This is a focused meeting on handling severe sovereign debt crises facilitated by a discussion on some of the latest developments in research. The conversation will be prompted by recent papers by CIGI Senior Fellows Susan Schadler and Brett House (joint with Richard Gitlin).
Global economic developments over the past two years have highlighted the difficult choices — from the role of the International Monetary Fund (IMF) to whether and how the private sector involvement takes place — in resolving severe sovereign debt crises. The complexity of these issues is evident in the recent debate about how the IMF handled the bail-out of Greek creditors and in the still unresolved debate about institutional arrangements for sovereign debt restructuring.

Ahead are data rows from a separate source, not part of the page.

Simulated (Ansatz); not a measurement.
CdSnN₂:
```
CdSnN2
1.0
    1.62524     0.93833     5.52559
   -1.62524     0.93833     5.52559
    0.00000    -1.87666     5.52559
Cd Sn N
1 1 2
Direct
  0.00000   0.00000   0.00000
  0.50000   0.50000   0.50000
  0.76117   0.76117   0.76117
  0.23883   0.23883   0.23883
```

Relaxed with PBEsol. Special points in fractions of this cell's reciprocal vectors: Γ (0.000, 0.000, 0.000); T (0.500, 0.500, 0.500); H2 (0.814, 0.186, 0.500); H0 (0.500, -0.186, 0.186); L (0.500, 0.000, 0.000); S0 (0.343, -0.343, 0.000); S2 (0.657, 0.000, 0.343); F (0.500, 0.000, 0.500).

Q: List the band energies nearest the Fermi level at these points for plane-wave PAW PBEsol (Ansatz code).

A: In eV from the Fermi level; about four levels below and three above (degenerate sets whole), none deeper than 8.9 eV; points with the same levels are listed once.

The effort to find the right framework for constraining the IMF’s discretion in bailing out private creditors goes back almost two decades. Through repeated crises during this period, a framework that adequately balances the need for flexibility and timely, decisive responses on the part of the IMF has eluded policy-makers. IMF’s recent ex-post review of its handling of the Greek crisis is but the latest expression of this concern. Clearly, another attempt to put in place a robust framework will be needed. The process will require a vigorous debate on whether and how past practices have met needs.
Complementary to this effort will be a renewed examination of the institutional arrangements for executing sovereign debt restructuring when it is determined to be critical to crisis resolution and the return of national economies to sustainable growth. Yet, since the failure of the Sovereign Debt Restructuring Mechanism (SDRM) proposal in 2003, the world has been at an impasse between proposals for statutory- and treaty-based approaches to restructuring sovereign debt, and market-based alternatives such as collective action clauses (CACs).
Susan Schadler is a CIGI Senior Fellow. She is a former deputy director of the International Monetary Fund’s European Department. Her research interests include the sovereign debt crisis, global capital flows, global financial institutions and growth models for emerging market economies.
Brett House is a CIGI Senior Fellow. Additionally, he is a Visiting Scholar at Massey College, University of Toronto and Lecturer in the Economics Department and a Senior Fellow at the Jeanne Sauvé Foundation at McGill University. His research looks at the effects of trade liberalization on growth, the rise of emerging markets, and options to improve sovereign debt restructuring. He is also an advisor to and partner in Tau+ Investment Management, a start-up impact fund.